The Government will be asked by a UN committee tomorrow to justify its failure to act on “extraordinary rendition” and to legislate in the areas of abortion, transgender identity, non-traditional families and freedom of religion in schools.
It will also be asked to justify its policies on the summary deportation of certain foreign nationals, the continued use of “slopping out” in prisons and the imprisonment of debtors.
The questions are raised in a “Shadow Report” to the United Nations Committee on Civil and Political Rights, to which the Government is presenting its five-year report on the state of human rights in Ireland in Geneva today.
Three organisations, the Irish Council for Civil Liberties, FLAC and the Irish Penal Reform Trust, collaborated in preparing the Shadow Report to assist the UN committee in questioning the Government on its record.
They published this report in Dublin today, and it was launched by Judge Michael Kirby, the longest-serving judge on the High Court of Australia (its Supreme Court).
The UN Committee on Civil and Political Rights is the monitoring body for the UN Covenant on Civil and Political Rights, which Ireland ratified in 1989.
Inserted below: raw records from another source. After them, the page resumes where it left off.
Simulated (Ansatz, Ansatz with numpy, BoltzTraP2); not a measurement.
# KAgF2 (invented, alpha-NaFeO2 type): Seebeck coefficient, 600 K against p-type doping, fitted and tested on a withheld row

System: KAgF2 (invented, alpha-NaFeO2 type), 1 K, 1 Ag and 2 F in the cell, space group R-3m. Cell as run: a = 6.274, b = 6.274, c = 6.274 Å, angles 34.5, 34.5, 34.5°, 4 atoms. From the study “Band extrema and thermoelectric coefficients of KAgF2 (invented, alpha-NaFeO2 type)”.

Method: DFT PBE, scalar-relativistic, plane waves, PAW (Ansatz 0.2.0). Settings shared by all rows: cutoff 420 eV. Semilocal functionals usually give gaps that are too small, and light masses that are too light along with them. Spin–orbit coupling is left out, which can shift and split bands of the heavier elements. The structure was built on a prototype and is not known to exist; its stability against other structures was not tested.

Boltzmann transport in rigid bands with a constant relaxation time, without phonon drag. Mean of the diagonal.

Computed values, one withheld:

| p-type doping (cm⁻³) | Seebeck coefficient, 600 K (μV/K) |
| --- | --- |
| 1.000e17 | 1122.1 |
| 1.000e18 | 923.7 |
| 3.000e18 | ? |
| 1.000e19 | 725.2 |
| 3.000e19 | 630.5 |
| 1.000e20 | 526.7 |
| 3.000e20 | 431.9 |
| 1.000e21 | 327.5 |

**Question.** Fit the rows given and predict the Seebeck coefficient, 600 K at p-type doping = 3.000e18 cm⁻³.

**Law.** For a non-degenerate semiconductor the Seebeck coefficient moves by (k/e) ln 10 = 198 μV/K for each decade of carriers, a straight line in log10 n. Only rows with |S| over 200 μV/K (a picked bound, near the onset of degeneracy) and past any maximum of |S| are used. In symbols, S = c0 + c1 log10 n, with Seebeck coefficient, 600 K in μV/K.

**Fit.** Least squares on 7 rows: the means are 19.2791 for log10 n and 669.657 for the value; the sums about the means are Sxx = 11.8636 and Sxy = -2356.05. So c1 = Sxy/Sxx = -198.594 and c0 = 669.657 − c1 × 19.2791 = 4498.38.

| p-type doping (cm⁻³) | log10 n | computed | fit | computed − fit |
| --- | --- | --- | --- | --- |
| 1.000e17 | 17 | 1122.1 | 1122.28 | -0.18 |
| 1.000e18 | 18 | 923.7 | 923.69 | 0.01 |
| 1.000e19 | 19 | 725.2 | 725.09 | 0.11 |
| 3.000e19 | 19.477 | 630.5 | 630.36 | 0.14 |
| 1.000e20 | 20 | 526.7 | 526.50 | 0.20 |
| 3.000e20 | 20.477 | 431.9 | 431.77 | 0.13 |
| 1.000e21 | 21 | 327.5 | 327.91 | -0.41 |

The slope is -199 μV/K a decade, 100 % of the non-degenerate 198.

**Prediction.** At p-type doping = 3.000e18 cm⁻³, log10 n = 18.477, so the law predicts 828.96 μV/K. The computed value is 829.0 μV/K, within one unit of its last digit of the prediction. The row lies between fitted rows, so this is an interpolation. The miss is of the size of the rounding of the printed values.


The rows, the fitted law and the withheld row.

The committee asks signatory states to prepare reports on the implementation of the covenant, and such reports are submitted every five years. The states are then questioned on them, and human rights NGOs are asked to prepare “shadow reports” to assist in this.
The shadow report asks the Government why it has not legislated to incorporate the covenant into Irish law, including a provision asking the courts to take account of its rulings.
It also draws attention to the continued use of slopping out in Irish prisons, the planned summary deportation of people found not to be in possession of documents entitling them to be in Ireland without any allowance for explanation, the lack of availability of non-faith schools and the imprisonment of people for debt.